Sunday, October 5, 2008

Sinclair Lewis's "Arrowsmith"

Well, I went to my second book group meeting last Monday. It's like I get a contact high from being around people who are as passionate about books as I am. Two new women were there, giving us a total of nine people. Good group.

Our book for the month was "Arrowsmith" by Sinclair Lewis. I have never struggled so hard with a text. If it hadn't been "required reading" for the book group, I doubt I would have read beyond the first 100 pages. That's my tolerance level. If a book isn't good by 100 pages in, then it's never going to get good. Life is too short to read bad books. This particular book wasn't bad. I saw what Lewis was trying to do. Decrying the split between doctors practicing for money and status, and doctors who practice "pure science" for the love of discovery. But the eponymous "hero" of Arrowmith was a truly unlikeable person. He aged in the novel but never matured. He was incredibly whiny and self-centered. The book was written in the 1920s, so this could be one of the first attempts at the anti-hero. But I just didn't like it at all. I did like a few slang words I picked up from the book. "Chickabiddies" refers to young girls. "Hobbledehoy" evidently is a rube. I enjoy learning new words.

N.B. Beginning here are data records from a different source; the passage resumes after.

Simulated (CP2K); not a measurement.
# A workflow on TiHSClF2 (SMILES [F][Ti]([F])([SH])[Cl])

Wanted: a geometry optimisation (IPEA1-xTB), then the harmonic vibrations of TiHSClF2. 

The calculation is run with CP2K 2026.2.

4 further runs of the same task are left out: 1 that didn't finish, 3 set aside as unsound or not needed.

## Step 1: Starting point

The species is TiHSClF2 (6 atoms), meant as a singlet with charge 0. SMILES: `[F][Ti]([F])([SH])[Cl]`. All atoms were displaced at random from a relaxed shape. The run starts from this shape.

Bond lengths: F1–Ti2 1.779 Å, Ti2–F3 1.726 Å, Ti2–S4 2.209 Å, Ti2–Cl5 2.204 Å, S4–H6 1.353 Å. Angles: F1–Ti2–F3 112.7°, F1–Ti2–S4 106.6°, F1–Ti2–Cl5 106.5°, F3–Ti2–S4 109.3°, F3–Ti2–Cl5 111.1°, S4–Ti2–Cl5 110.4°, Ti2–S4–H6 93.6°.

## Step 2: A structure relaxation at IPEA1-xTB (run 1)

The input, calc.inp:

Not many of the women in the book group finished the book. Those who did echoed my sentiments. It's interesting to see the different views brought to the book group conversations. No one talks about their jobs, or their former jobs (some seem as if they are retired). I find that refreshing. I hate how Americans (and yes, I am an American, but I can still criticize my own culture) always ask "what do you do?" as an introductory question. Europeans don't do that. I read this quote once -- "Some day we shall be judged by who we are and what we did, not what we are and who we did." About sums up my wishes for the future.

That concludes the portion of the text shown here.